The four plots generated by the code are (in order p1, p2, then p3 and p4):

Four Styled Line Graphs in R

Stata

In Stata, one can create plot lines using the command line, which in combination with twoway allows you to modify components of sub-plots individually. In this demonstration, I will use minimal formatting, but will apply minimal modifications using Ben Jann’s grstyle.

** Setup: Install grstyle
ssc install grstyle
grstyle init
grstyle color background white
grstyle set legend, nobox

Setup

First, you need to load the data into Stata. The data is a copy from the data economics available within ggplot package, and translated using foreign.

use https://friosavila.github.io/playingwithstata/rnd_dta/economics, clear
** Since this was taken directly from R, the date variable will not be formatted.
** We can format the date using the following.
format date %tdCCYY
** This indicates to create a _mask_, to put on top of "data"
** but only display the "year"

Simple line plot

Now, For a simple plot, we could use the following syntax:

line yvar1 [yvar2 yvar3 ...] xvar1

This requests plotting all variables yvarX against xvar1 (horizontal axis). Internally, the command connects every pair of data [yvar1,xvar1] sequentially, based on the order they appear in the dataset. Below, we can do that, plotting unemployment duration uempmed vs date.

line uempmed date

Simple Line Graph in Stata

Something to keep in mind. If the dataset is not sorted by date, you may end up with a lineplot that is all over the place. For example:

sort uempmed
line uempmed date

Unsorted line graph in Stata

To avoid this, it is recommended to use the option sort.

line uempmed date, sort

Simple Line Graph in Stata

Adding titles, and axis titles

The next thing you may want to do is add information to the plot, so its easier to understand what the figure is showing. Specifically, we can add information on the vertical axis using ytitle(). I will also use xtitle() to drop the horizontal axis information, and add a title title().

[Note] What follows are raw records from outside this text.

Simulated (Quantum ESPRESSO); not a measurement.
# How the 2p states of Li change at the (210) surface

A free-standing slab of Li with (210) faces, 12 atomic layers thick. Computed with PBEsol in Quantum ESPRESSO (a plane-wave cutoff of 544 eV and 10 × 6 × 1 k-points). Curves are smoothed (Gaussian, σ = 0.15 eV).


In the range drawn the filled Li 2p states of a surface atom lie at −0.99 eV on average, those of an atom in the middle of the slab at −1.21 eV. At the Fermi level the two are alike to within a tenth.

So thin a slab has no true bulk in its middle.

line  uempmed date, sort ///
      ytitle("# of weeks") xtitle("") ///
      title(Unemployment Duration)

Stata line graph with title

Changing Line characteristics.

It is also possible to modify the line width lwidth(), line color lcolor(), and line pattern lpattern(). To show how this can affect the plot, below 4 examples are provided.

Notice that each plot is saved in memory using name(), and all are combined using graph combine.

line uempmed date, sort ///
ytitle("# of weeks") xtitle("") ///
title(Unemployment Duration 1) ///
lwidth(.5) lcolor(red) lpattern(solid) name(m1,replace)

line uempmed date, sort ///
ytitle("# of weeks") xtitle("") ///
title(Unemployment Duration 2) ///
lwidth(.25) lcolor(gold) lpattern(dash) name(m2,replace)

line uempmed date, sort ///
ytitle("# of weeks") xtitle("") ///
title(Unemployment Duration 3) ///
lwidth(1) lcolor("68 170 153") lpattern(dot) name(m3,replace)

line uempmed date, sort ///
ytitle("# of weeks") xtitle("") ///
title(Unemployment Duration 4) ///
lwidth(.5) lcolor(navy%50) lpattern(dash_dot) name(m4,replace)

graph combine m1 m2 m3 m4

Four styled line graphs in Stata

Ploting Multiple Lines, and different axis

You may also want to plot multiple variables in the same figure. There are two ways to do this:

twoway  (line uempmed date, sort lwidth(.75) lpattern(solid) ) ///
        (line psavert date, sort lwidth(.25) lpattern(dash) ), ///
        legend (order(1 "Unemployment duration" 2 "Saving rate")) 
  
line  uempmed psavert  date, sort lwidth(0.75 .25) lpattern(solid dash) ///
      legend(order(1 "Unemployment duration" 2 "Saving rate")) 

Both options provide the same figure, however, I prefer the first option since that allows for more flexibility.

Stata line graph with multiple lines

You can also choose to plot each variable in a different axis. Each axis can have its own title.

twoway  (line uempmed date, sort lwidth(.75) lpattern(solid) yaxis(1)) ///
        (line psavert date, sort lwidth(.25) lpattern(dash) yaxis(2)), ///
    legend(order(1 "Unemployment duration" 2 "Saving rate")) ///
    ytitle(Weeks ,axis(1) ) ytitle(Interest rate,axis(2) ) 

Stata line graph with multiple axes

Adding informative Vertical lines.

Finally, it is possible to add vertical lines. This may be useful, for example, to differentiate the great recession period. Additionally, in this plot, I add a note.

twoway  (line uempmed date, sort lwidth(.75) lpattern(solid) yaxis(1)) ///
        (line psavert date, sort lwidth(.25) lpattern(dash) yaxis(2)), ///
        legend(order(1 "Unemployment duration" 2 "Saving rate")) ///
        ytitle(Weeks ,axis(1) ) ytitle(Interest rate,axis(2) )  ///
        xline(`=td(1dec2007)'/`=td(30jun2008)', lcolor(gs8)) ///
        note("Note:Grey Area marks the Great recession Period") ///
        title("Unemployement Duration and" "Saving Rate")

Stata line graph with vertical line marker